In 2013, Missy Robbins was on top of the world. As the executive chef of two Michelin-starred kitchens in New York City, she'd reached the apex of success in her field, had the respect of her peers and adoration of her customers, and operated a couple of consistently bustling dining rooms in one of the toughest restaurant cities on the planet. Then she walked away from it all to take a break and focus on her own wellbeing.

Through essays and recipes, Robbins' new cookbook Breakfast, Lunch, Dinner…Life explores the chef's leap of faith into a hiatus from restaurant life to examine what truly matters to her and makes her happy. Now in the best physical shape of her life, Robbins is at the helm of her own wildly popular Brooklyn restaurant Lilia, and shares some wisdom for anyone in a love affair with food and restaurants.    

Cooking Light: How did you realize that you needed to make a drastic change?

Missy Robbins: I knew I wanted to do something else, but I didn't know what that something was. It didn't necessarily mean a restaurant. There was a part of me that wanted to have a quote unquote "normal life" and I didn't want to be at work until 11 at night anymore. I also knew that I was overweight and I didn't feel good when I woke up.

Credit: Getty: Daniel Zuchnik / Stringer

CL: You used this time off to address your physical health. How did you re-frame your relationship with your body and food?

MR: I was doing Pilates three times a week with a personal trainer—a luxury when you have no income—and I learned that you can exercise as much as you want, but if you have a shitty diet, nothing changes. When you're a chef, it's incredibly tough. You're taught to ignore what your body feels like, but I finally had the time for myself.

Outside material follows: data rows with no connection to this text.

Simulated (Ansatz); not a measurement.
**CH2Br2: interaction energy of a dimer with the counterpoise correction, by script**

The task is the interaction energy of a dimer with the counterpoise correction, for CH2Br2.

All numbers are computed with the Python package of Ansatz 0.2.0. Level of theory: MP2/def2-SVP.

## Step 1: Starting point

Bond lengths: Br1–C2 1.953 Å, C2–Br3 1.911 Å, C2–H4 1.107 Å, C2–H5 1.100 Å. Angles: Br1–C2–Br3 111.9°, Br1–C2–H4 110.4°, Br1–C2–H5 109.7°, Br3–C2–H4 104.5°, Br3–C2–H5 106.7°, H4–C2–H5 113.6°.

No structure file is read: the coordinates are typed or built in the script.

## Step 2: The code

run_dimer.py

I went on Weight Watchers and lost five pounds in the first week. At first I took it very seriously and eliminated a lot of foods. I stopped eating pasta, then gradually reintroduced it; pasta became vegetables with pasta rather than pasta with vegetables. I ate a lot less of it and then gradually I just didn't need it. I'm perfectly satisfied.

But I literally don't put anything in my mouth anymore without knowing how many [Weight Watchers] points it is. It is obsessive behavior and I don't know if it's any different from any other addiction, but if you know that's your vice, you have to control it. Now I understand how I feel when I slip a little bit—like going to Lucali and eating a whole pizza because it is that good—and I know the next day I'm going to eat totally differently and get back on track.

CL: You're 46. Let's say 23-year-old chef Missy walks into your kitchen and asks for advice. What do you tell her?

MR: I'd definitely tell her to take care of herself. We look at our staff as a whole, front and back of house, and we try to impart a healthy environment for them and a healthy lifestyle.

Credit: Photo: Amazon.

CL: What does a healthy lifestyle mean when you work in a restaurant?

MR: It's exercising and eating well, not going out every night and drinking like cooks do. It's surrounding yourself with healthy and good people, working in a healthy environment, sleeping enough, taking a moment to do whatever it is that makes you happy—whether it's sitting very leisurely with a cup of coffee, going out to breakfast with a friend, taking a run or going to Pilates. It's very important to do that for yourself. I work very differently now and I make time for those moments.

I missed out on important life events, weddings, and family stuff. I don't want the people who work for me to do that anymore.